This Article is From Jul 04, 2014

Ukraine Agrees to Crisis Talks with Rebels and Russia

Kiev: Ukraine's embattled new leader agreed on Friday to immediate crisis talks with rebel commanders and Russia aimed at stemming the bloodshed that has threatened his country's survival and ruptured East-West ties.

Clashes in the economically-vital border regions of Lugansk and Donetsk have picked up with renewed vigour since Ukrainian President Petro Poroshenko tore up a 10-day ceasefire earlier this week.

His decision on Monday was immediately followed by the launch of a "massive" offensive by Kiev that led President Vladimir Putin to warn that Russia has the right to protect its compatriots in Ukraine.
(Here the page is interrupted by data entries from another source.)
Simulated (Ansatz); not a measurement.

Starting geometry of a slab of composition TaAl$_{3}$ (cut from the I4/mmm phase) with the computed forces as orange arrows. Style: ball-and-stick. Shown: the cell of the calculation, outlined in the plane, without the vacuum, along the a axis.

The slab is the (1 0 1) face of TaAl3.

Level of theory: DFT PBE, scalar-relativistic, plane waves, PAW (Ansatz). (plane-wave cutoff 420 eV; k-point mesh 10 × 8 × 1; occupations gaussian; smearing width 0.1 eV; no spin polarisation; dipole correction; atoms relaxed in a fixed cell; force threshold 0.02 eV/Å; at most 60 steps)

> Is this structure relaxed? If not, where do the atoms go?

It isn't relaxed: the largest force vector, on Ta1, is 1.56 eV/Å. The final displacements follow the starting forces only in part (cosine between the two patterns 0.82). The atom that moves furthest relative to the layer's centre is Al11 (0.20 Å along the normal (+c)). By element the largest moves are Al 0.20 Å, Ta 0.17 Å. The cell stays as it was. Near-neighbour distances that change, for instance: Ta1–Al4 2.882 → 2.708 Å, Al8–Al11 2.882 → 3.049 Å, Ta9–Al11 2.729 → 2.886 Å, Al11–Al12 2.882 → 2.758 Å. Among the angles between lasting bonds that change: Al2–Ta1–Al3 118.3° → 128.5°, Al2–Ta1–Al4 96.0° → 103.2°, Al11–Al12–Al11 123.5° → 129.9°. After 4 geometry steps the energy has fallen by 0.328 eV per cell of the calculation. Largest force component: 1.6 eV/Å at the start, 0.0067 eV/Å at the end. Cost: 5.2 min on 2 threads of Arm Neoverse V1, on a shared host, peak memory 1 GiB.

The head of Ukraine's national security and defence council said government forces had regained control over 23 of the conflict zone's 36 local regions. But the military also reported the loss of nine soldiers in the latest overnight exchanges of mortar fire.

The uprising was sparked by the February ouster of a pro-Kremlin administration and fuelled by Russia's subsequent seizure of Crimea. Nearly three months of guerrilla warfare has killed more than 460 people and left Western leaders frustrated by repeated mediation failures.

But the ongoing low-scale warfare on the European Union's eastern frontier has also unified the West in its biggest pushback to date against Putin's seeming attempt to reassert command over former Soviet lands.

Russia now faces the threat of devastating economic sanctions should Putin fail to explicitly order the militias to lay down their arms.

France and Germany - still hoping to avoid new punitive steps that would damage their own economies - have spearheaded efforts to set up new European-mediated discussions that would bring Poroshenko's envoys into rare contact with the rebel command.

US President Barack Obama and British Foreign Secretary William Hague both pressed Putin on Thursday to make sure the separatists attend the next meeting.

Poroshenko's decision to propose the next discussions for Saturday followed yet another telephone exchange with German Chancellor Angela Merkel and French President Francois Hollande.

The Ukrainian leader then told EU foreign policy chief Catherine Ashton that he had "proposed a place and time for the meeting and is waiting the other party's confirmation."

Kiev has balked at the idea of holding another round-table in rebel-held Donetsk - a location in which Moscow carries widespread influence.

A source at the Organisation and Security and Cooperation in Europe (OSCE) - a Vienna-based body first formed to preserve peace in the Cold War era and now leading the nascent peace talks - said Donetsk remained the most likely venue for the so-called Contact Group discussion.

But the number two man in the Donetsk rebel cabinet told Interfax that he had been told that Kiev had rejected the city for security reasons and was instead proposing the Belarus capital Minsk.

Russia as 'junior partner'


The United States has preferred not to play a direct role in the negotiations this time around after its decision to send senior diplomats during the winter protests in Kiev enraged the Kremlin.

Obama has had regular phone calls with European heads of state and Putin himself that underscored his concern about Russia's expansionist threat, but Washington's long-distance approach has done little to appease Moscow.

"The United States believes that it won the Cold War and that Russia - a successor to the Soviet Union - lost," Deputy Foreign Minister Sergey Ryabkov told Moscow's Kommersant daily.

"And from this it concludes that Moscow must obey and conduct itself in international affairs... as a junior partner."

Poroshenko's security worries have been compounded by headaches over an imploding economy and Russia's decision in June to cut off gas supplies over disputed debts.

Ukraine is hoping to wean itself off its historic reliance on fuel from Russia. The finance ministry on Thursday published an eight-point blueprint on switching homes and heavy industry away from natural gas.

The long-term plan includes a greater reliance on coal and construction of new plants for converting cheaper liquified natural gas imports from the United States.